I’m putting together an AM5 build. It’s been in progress for over a month because when all the parts finally arrived and I put the basic system together and bench tested it, it didn’t work! First time this has happened (it’s true I tell you! I put together a 5950X and i9-12900 system last year and they’re working perfectly).
I bought a replacement motherboard - same unit - plus memory and a processor from a large well-known online retailer.
After swapping everything and replacing the original 7950X with a 7600X (least expensive Zen4 processor at the time) it looks like the original CPU is DOA. I’m attempting to RMA it.
So I have two motherboards and two sets of memory and an extra CPU. I’m not going to attempt to return the CPU (it’s been slathered with thermal paste, or thermal paté as they once said on GN) - I may ebay it - but I’m thinking of attempting to return the original motherboard and memory even though they seem to work OK. But I didn’t know that until I’d replaced everything in a quest to get the system working.

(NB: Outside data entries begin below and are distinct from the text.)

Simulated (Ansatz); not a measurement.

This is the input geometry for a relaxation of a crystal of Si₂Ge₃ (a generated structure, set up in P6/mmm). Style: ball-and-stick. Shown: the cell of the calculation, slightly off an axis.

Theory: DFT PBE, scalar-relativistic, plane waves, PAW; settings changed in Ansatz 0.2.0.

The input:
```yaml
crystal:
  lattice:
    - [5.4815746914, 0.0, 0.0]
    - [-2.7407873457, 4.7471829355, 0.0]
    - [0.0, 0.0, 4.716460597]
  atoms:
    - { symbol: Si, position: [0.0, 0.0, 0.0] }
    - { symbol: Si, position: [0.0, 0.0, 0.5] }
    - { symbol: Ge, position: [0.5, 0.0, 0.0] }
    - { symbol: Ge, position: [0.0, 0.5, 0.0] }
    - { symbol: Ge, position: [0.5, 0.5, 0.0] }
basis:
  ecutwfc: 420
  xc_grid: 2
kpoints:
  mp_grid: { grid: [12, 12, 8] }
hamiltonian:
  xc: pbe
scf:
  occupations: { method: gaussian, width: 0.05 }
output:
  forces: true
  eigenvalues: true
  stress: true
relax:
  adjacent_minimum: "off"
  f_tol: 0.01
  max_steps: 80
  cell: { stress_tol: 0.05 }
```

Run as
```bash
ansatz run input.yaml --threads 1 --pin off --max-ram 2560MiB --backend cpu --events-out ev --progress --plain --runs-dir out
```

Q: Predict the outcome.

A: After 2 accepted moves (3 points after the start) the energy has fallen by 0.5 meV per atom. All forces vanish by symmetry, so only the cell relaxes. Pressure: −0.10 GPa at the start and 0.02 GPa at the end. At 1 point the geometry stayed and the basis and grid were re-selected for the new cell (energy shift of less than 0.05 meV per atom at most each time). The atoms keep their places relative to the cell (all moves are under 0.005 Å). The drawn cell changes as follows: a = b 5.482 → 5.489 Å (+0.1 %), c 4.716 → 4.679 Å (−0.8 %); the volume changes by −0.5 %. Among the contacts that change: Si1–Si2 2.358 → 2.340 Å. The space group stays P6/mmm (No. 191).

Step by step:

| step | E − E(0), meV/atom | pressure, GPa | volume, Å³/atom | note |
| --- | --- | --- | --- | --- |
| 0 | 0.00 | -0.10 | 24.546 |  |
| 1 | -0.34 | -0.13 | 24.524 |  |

It seems that returning items that are already opened and tested is an acceptable protected consumer right, but personally I’m not normally in the habit of returning anything, and I feel in a bit of a moral quandary returning the items. Should I have bought replacements in the first place? I didn’t have an easy way to try and track down what the problem was (thanks in large part to inadequate debug facilities on the particular board I purchased, I feel) without swapping items and I didn’t have spare ones just sitting around.
So, would you attempt to return the items and get the money back, create a second machine, flog the parts on ebay etc., or stick them on a shelf in the hope that they could be put to good use in the future?
PS: The two systems that worked perfectly from the off both have POST codes, which of course were not required. Kind of Sod’s Law?